For one couple and four firemen early Monday morning was a very scary time.
Harmony Road residents Bryan and Kayla Wallace were asleep in their home when they were awoken by smoke. When they exited they first saw smoke from the second floor.
By the time the sun came up, the home was destroyed, and four firemen had narrowly escaped after the ceiling collapsed while they were on the second floor.
It started at 2:26 a.m. when the Tri-Community Volunteer Fire Department was dispatched to the residence, arriving at 2:30 a.m. Initial inspection showed flames and smoke coming from a small area on the second floor, according to Tri-Community Fire Chief Cole Robbins. Robbins requested additional water because the size of the home with the Southwest, South Marion and Foxworth departments responding.
Robbins, Tyler Creel, Cameron Singley and Kade Ramshur entered the home through the front door. The fire was contained initially to the second floor only, and all four firemen went up the stairs to combat it. While fighting the fire upstairs, the fire spread to the attic, unbeknownst to the firemen.
While still on the second floor, the ceiling and roof collapsed into the living room on the first floor while the men were upstairs, causing the first floor to become fully engulfed. The stairs that the firemen had first climbed up were now in flames, trapping the men on the second floor of the burning residence.
“In 13 years never has anything like this happened or come close to happening,” Robbins said in a phone interview Tuesday morning.

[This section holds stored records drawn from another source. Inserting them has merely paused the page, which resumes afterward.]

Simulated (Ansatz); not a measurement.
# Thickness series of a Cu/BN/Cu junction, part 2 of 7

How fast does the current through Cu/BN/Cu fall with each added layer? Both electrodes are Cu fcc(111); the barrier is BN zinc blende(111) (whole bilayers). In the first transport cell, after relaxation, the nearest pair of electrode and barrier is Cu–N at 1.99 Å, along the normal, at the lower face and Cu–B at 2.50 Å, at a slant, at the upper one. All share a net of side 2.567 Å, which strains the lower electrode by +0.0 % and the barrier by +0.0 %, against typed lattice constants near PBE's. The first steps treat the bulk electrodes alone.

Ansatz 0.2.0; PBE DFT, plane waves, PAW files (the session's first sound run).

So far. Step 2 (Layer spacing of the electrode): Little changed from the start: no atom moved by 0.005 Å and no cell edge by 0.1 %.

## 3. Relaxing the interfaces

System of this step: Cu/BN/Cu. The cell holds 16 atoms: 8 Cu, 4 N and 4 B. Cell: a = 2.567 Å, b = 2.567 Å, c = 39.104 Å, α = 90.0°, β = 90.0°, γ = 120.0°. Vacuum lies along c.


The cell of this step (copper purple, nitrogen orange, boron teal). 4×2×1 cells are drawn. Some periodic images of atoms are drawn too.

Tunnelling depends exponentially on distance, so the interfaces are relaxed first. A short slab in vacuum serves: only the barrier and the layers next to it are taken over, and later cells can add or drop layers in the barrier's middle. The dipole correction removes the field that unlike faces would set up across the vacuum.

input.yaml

Not only were the men trapped but because of the fallen debris, something caught their hose, shutting off the water so they had no water to help escape the inferno. They knew at this point they needed to get out of the building and were trying to determine the best way. But Robbins said between the dark smoke and flames you could not see.
The stair railing collapsed from the flames, causing Creel to fall from the second floor to the first floor. Thankfully, he was not injured and was able to make it out the front door.
The other three were still trapped upstairs in the raging fire and decided the best thing to do was jump down to the first floor to get out. Robbins and Ramshur made the jump and were able to safely make it out the back door.
“By the grace of God nothing was broken. I knew I might break a leg if I jumped but I would do it to get out,” Robbins said.
Ramshur, who will be 18 in two weeks, described what happened Tuesday.
“It was like I was in a lake of fire, and it was burning all around me. I couldn’t see anything; my face mask was fogging up, and smoke was everywhere,” he said. “I just stuck with my training and remembered there was a door in the back when I went in. So I ran for the door and jumped off the back porch and got away.”
Meanwhile, Singley was unable to determine if the first three had made it out of the fire due to the limited visibility and sought a different way to exit the home. He made his way to a small window and signaled to the firemen he was still there and trapped. Outside Creel and Robbins climbed the ladders to the roof to get to Singley. Initially the window was not big enough to pull Singley through, but Robbins and Creel worked on the window, making it bigger. Once Singley was able to remove his breathing apparatus and helmet, he was able to be pulled through the opening head first.
After he was able to turn right side up, he, Creel and Robbins climbed down the ladder. Robbins realized once the four were out of the house between the adrenaline rush and heat exhaustion, he had to call Columbia Fire Department for mutual aid for manpower. Columbia responded, and the flames were eventually extinguished.
The home was a total loss.
“I still can’t wrap my head around this,” homeowner Bryan Wallace said Tuesday outside the still smoldering structure. He and his wife were waiting for the insurance adjuster to come.
“It could have been so much worse,” Kayla Wallace said.
Robbins said he has been in touch with the other firefighters who all were shook up but otherwise all right. Creel suffered very minor damage to his hands from breaking out the window.
The only other injury came from when a hose coupling struck just above the upper lip of South Marion Chief Anthony Dillon, causing him to get stitches. He was helping during water shuttling operations and was not inside the building.
For Robbins it has been a time of reflection in the few days since then. He said he wasn’t scared when all of it happed, but afterward when he had time to think, it got to him.
“Thinking about it you get scared because of what could have happened. I knew I wouldn’t get burned because the gear was designed to protect you,” he said. "It has given me more of a positive outlook."
Tri-Community responded with 15 firefighters, three engines, one tanker and one squad truck. The Columbia Fire Department responded with six firefighters, Southwest had one firefighter and one engine, South Marion had one firefighter and Foxworth had two engines, one tanker and five firefighters.